Enforcement of Foreign Arbitral Award
Foreign arbitral award refers to an award resulting from arbitration, the proceedings of which were in whole, or in the most part, conducted outside Thailand and wherein one of the parties involved in the dispute was not a person of Thai nationality.

Under section 29 of the Arbitration Act of 1987, a foreign arbitral award will be recognized and enforceable in Thailand, only if it is made in accordance with bilateral or multilateral treaties or conventions which Thailand is a party of or has acceded to.
Currently, these treaties and conventions are the 1927 Convention on the Enforcement of Foreign Arbitral Awards (Geneva Convention); the 1958 Convention on the Recognition and Enforcement of Foreign Arbitral Awards (New York Convention); and the Treaty of Amity and Economic Relations between the Kingdom of Thailand and the United States of America.

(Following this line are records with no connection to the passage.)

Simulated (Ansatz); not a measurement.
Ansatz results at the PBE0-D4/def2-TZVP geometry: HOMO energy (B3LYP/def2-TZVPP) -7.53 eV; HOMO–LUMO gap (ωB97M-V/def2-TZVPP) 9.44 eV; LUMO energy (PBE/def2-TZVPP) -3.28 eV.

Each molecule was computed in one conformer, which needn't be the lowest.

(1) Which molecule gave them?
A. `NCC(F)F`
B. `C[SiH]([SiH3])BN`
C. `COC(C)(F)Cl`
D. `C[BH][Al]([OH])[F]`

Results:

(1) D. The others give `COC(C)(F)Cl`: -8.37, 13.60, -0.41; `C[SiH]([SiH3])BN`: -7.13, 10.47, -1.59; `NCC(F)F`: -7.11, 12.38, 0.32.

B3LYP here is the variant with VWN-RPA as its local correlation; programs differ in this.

The Arbitration Act of 1987 expressly states that the action for enforcement of arbitral award (by way of a confirmed judgment) must be initiated in a Thai court within one year from the date the award was sent to the parties by the arbitrators. The Act also states clearly the preconditions for enforcement as well as the reservations made by Thailand under both the Geneva and New York conventions. For instance, the court may refuse recognition if the subject matter of the dispute is not resolvable by arbitration or the recognition would be contrary to public policy or the good morals of Thailand. In addition, it must be legally valid and final in the country where the arbitration was held and at least one of the parties to the dispute must be a subject of one of the member countries of these conventions.

Entering Arbitration
Thai courts will compel arbitration if a written agreement to arbitrate exists between the parties.

Interlocutory arbitration may be sanctioned by the courts upon the written request from the litigants concerned, if the court's view is that expeditions and fair resolutions of the cases can be achieved by arbitration. Such a request may be made at any time during the trial, but must be submitted before the final judgment. An arbitrator will be appointed pursuant to the agreement of the litigants. Failing such an agreement, the court may appoint any arbitrator as it deems appropriate.

Prehearing Procedure
Pre-arbitration remedies are available as "temporary measures before judgment". Good cause must be shown to the court by a petitioner, that there is an urgent necessity to protect his interests during the arbitration proceedings. Temporary measures are granted by the court in the form of orders for attachment, seizure, restraint or through a cease or desist order.

There are no definite requirements regarding advanced notice to the parties concerned. The court merely wishes to be satisfied that an action by one party be made known to the other party and that this party has sufficient time to respond.

Procedure at the Hearing
Before giving an award, the arbitrators are required to hear all the parties and may make inquiries as they deem appropriate. In the absence of a written agreement of the parties concerned or an order of the court, the arbitrators are also empowered to define issues or disputes and to adopt their own rules and procedures for hearings. The parties may present evidence and examine or cross-examine witnesses during the arbitration proceedings. Through the authority of the court, the arbitrators may summon documents, subpoena witnesses and request witnesses to testify under oath. The rules of evidence and procedure stipulated in the Civil Procedures Code may be made applicable to arbitration mutates mutandis. Arbitrators' fees may be fixed by agreement of the parties or by the courts. Witnesses' fees may be fixed by the arbitrators, taking into consideration the "going rates", which are generally approved by the courts.

Institutional Arbitration
An institutional arbitration may be conducted in Thailand under the auspices of either the Arbitration Tribunal of the Board of Trade (The Thai Chamber of Commerce) or under the rules called the "Thai Commercial Arbitration Rules", which were modeled after the ICC's Conciliation and Arbitration Rules. The Arbitration Office of the Ministry of Justice adopts its own arbitration rules. These rules are quite comprehensive and substantially reflect a constructive combination of the ICC's, UNICITRAL's and American Arbitration Association's rules. The Office has maintained a list of experts and experienced persons, 128 in total, who are capable of serving as arbitrators in such areas as labor, investment, international trade, maritime law, intellectual property, insurance, land, minerals and petroleum, torts and contracts, etc. The Office also makes available to interested parties facilities and office equipment for conciliation and arbitration proceedings at a nominal cost.